Re: Semantic web architectural requirement [was Re: Squaring the HTTP-range-14 circle]

On Tue, 2011-06-21 at 17:52 -0400, Alan Ruttenberg wrote:
> On Tue, Jun 21, 2011 at 5:06 PM, David Booth <david@dbooth.org> wrote:
> > [Moving this comment to the AWWSW list, as I think it will be more
> > appropriate there.]
> > Following up on:
> > http://lists.w3.org/Archives/Public/public-lod/2011Jun/0362.html
> >
> > On Sat, 2011-06-18 at 23:05 -0500, Pat Hayes wrote:
> >> Really (sorry to keep raining on the parade, but) it is not as simple
> >> as this. Look, it is indeed easy to not bother distinguishing male
> >> from female dogs. One simply talks of dogs without mentioning gender,
> >> and there is a lot that can be said about dogs without getting into
> >> that second topic. But confusing web pages, or documents more
> >> generally, with the things the documents are about, now that does
> >> matter a lot more, simply because it is virtually impossible to say
> >> *anything* about documents-or-things without immediately being clear
> >> which of them - documents or things - one is talking about. And there
> >> is a good reason why this particular confusion is so destructive.
> >> Unlike the dogs-vs-bitches case, the difference between the document
> >> and its topic, the thing, is that one is ABOUT the other. This is not
> >> simply a matter of ignoring some potentially relevant information (the
> >> gender of the dog) because one is temporarily not concerned with it:
> >> it is two different ways of using the very names that are the fabric
> >> of the descriptive representations themselves. It confuses language
> >> with language use, confuses language with meta-language. It is like
> >> saying giraffe has seven letters rather than "giraffe" has seven
> >> letters. Maybe this does not break Web architecture, but it certainly
> >> breaks **semantic** architecture.
> >
> > I don't think that's correct.  AFAICT what's important for the semantic
> > web from an architectural perspective is the following:
> >
> >  The client must be able to use a simple, architecturally
> >  authoritative algorithm to determine, with full fidelity,
> >  the URI owner's formally expressed identity for the resource.
> >
> > To pick this apart and explain what I mean:
> >
> > Why "simple"?  To facilitate widespread uptake.
> >
> > Why "architecturally authoritative"?  So that everyone knows how the
> > architecture is supposed to work.  This is like having an authoritative
> > specification for HTTP: you don't want different people having different
> > ideas about how HTTP is supposed to work.
> >
> > Why "algorithm"?  So that it can be done by a machine.
> >
> 
> Below is where your error is. The fact of the matter is that
> 
> a) current representation languages do not allow us to say all we mean

Agreed, but we can still say *enough* to make useful applications.

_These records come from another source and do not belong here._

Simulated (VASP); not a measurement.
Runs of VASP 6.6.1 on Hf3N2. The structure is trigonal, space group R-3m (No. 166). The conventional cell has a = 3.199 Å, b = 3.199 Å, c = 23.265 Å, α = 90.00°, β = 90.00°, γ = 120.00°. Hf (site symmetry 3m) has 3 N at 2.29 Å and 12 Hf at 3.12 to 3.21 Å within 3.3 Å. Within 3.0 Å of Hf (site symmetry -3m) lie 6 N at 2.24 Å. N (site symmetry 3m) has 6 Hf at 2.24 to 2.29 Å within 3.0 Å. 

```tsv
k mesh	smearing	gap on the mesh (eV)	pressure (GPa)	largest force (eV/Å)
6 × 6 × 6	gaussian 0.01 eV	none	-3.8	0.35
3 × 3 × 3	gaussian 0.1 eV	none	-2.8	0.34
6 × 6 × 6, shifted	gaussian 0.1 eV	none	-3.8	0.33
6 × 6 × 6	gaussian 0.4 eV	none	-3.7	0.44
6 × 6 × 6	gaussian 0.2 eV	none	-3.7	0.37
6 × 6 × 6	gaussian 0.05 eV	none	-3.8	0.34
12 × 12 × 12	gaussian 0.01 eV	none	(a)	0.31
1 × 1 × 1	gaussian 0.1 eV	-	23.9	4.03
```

> b) most people aren't even skilled enough to say what can be said
> using these languages

Okay, but I don't see how that is relevant.  There is no requirement
that everyone be able to write quality RDF.

> c) even among the people who are skilled enough with the formalism,
> there remain difficult ontological issues that need to be addressed in
> order to effectively communicate formally.

What issues do you mean?

> 
> So there can not be "full fidelity" (in the usual sense of the word)
> without human intermediation somewhere in the system, for a number of
> reasons.

I explained what I meant by "full fidelity", and I clearly excluded
semantics that require human intervention, because the goal is fully
automated machine processing.  Think of "full fidelity" as "having the
same formal entailments".  If the RDF, OWL, etc. specifications cannot
assure us of having the same entailments then they need to be sent back
to their working groups and corrected.

> 
> Suggesting what you suggest below therefore
> 
> a) Encourages miscommunication, because full fidelity communication
> isn't feasible and you encourage people to say anything consistent
> with the published assertions *even if we all know it doesn't make
> sense*.

"Making sense" is irrelevant if it is useful to applications.   Modeling
the world as flat doesn't "make sense" in that the real world clearly is
not flat, but still such data can be useful for *some* applications, and
it may even be *better* for some applications than data that more
accurately describes the world, because it is simpler.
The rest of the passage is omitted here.